Seventeen students enrolled in the class, which featured guest lecturers including Media 2070 Project Director Collette Watson and Media 2070 co-founder Alicia Bell. Many of the students had read the 100-page Media 2070 research essay — which chronicles media harms as well as Black resistance — in their introduction to journalism course. Using the essay as a starting point, we examined how the media system has harmed communities of color for centuries.

This dates back to colonial times, when profits from the trafficking of enslaved people helped keep newspapers afloat. The Boston News Letter, the nation’s first continuously published newspaper, published a slave ad less than a month after its founding in 1704 — with the publisher serving as the broker. In 1898, the white-supremacist publisher and editor of Raleigh’s News & Observer, Josephus Daniels, engineered a disinformation campaign that helped incite a coup. The violent attack overthrew Wilmington, North Carolina’s multiracial government — the only armed overthrow of a local government in U.S. history.

In examining this history of harm, the class drew on texts including the historic 1968 Kerner Commission report — which faulted the media for contributing to the nation’s “black-white schism” — and News for All the People: The Epic Story of Race and the American Media, which Free Press’ Joseph Torres co-wrote. We explored how the crime beat parrots police talking points and stigmatizes Black people — and imagined alternatives that would center communities.

And we examined how the media operates as a system. Most people believe that the media is some nebulous, unbiased thing that just happens to exist. In reality — similar to the criminal-justice system or the health-care system — the media system was intentionally constructed and designed to hoard power, extract labor and primarily benefit the political and material interests of certain people (mainly, white men).

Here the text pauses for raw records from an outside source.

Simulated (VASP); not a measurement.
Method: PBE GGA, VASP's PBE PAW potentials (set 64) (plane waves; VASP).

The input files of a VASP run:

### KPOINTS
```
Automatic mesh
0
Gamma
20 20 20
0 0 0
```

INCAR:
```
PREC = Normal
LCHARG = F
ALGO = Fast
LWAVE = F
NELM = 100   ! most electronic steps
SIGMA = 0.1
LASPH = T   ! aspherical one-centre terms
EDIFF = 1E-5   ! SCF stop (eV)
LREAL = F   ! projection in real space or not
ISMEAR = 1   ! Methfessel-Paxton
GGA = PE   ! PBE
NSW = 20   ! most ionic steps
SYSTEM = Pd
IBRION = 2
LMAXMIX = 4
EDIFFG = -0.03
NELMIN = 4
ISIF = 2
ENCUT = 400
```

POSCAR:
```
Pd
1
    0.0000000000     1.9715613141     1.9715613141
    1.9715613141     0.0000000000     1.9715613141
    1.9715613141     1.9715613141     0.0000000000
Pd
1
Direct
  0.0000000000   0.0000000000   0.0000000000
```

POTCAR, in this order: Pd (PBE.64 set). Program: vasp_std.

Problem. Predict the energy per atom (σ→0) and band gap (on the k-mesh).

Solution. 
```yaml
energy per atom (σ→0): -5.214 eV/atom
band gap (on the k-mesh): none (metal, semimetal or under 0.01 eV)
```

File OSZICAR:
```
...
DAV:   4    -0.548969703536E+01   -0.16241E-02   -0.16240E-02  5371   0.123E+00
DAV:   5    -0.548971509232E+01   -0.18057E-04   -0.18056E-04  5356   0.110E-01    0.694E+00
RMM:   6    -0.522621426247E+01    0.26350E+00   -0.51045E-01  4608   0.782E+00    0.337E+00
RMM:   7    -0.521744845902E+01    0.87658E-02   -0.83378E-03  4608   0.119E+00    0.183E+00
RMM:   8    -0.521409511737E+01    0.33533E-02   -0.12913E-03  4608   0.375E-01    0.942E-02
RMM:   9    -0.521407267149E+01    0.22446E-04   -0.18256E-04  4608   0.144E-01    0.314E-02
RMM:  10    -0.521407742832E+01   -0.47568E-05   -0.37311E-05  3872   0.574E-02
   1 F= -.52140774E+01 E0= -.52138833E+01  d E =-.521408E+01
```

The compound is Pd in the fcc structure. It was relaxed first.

We also delved into the power of apologies. In the wake of George Floyd’s murder, news outlets ranging from The Los Angeles Times to the Kansas City Star have apologized for harming Black communities. Some of these apologies have been superficial and performative; we examined how The Guardian, on the other hand, engaged in a program of restorative justice after uncovering its founders’ links to the transatlantic slave trade.

From harm to reparations

A powerful quote from pioneering journalist and anti-lynching activist Ida B. Wells guided Media 2070’s design of this class: “The way to right wrongs is to turn the light of truth upon them.”

We believe that it’s necessary to acknowledge the harmful history of U.S. media — and demand accountability — to build something better. Going beyond apologies and acknowledgements of wrongdoing, we explored the reparations cycle developed by our close allies at Liberation Ventures. Ultimately, the goal of the cycle is redress, which includes meaningful transfers of power and actual follow-through on promises of restitution. Redress leads to a future in which our people can survive and thrive.

We believe care must be part of that future. In 2021, Media 2070 called on news organizations to sign a pledge to care for Black journalists and communities. Within the media-reparations college course, we looked more deeply at what processes could generate care. In one project, students created a harm audit of the media system as a whole; they then created a care plan for what they envisioned a future media could look like.

Within their harm audit, students asked questions about articles that did a poor job of reporting on issues of race and justice — and asked what newsrooms could do differently. The care plan was a set of recommendations to consider and implement. As part of their final project, students developed a speculative report in which they wrote a future headline — lifting up their dreams of a just future — and then crafted opinion pieces documenting the strategies needed to arrive at that future. Exploring issues including gun control, climate change and racial justice, the students indicated a great appreciation for class sessions where they could use their imaginations to dream up what a new kind of journalism and world could look like.

The Media 2070 team is hoping to take this course to other college campuses, especially Historically Black Colleges and Universities (HBCUs). We’re also exploring ways to collaborate with professors to weave some of these teachings into existing coursework and academic programming.

As we contemplate what’s next for the media-reparations curriculum, the Media 2070 team is drawing inspiration from our Colorado College students. One Black student said that prior to taking the class they were losing hope that things could ever be different — but the course illuminated what was possible, and energized them to get involved in the fight for media reparations. At the conclusion of the class, another student offered a similar reflection on what they anticipate for their future: “On my way to dismantle the systems of harm in the media!”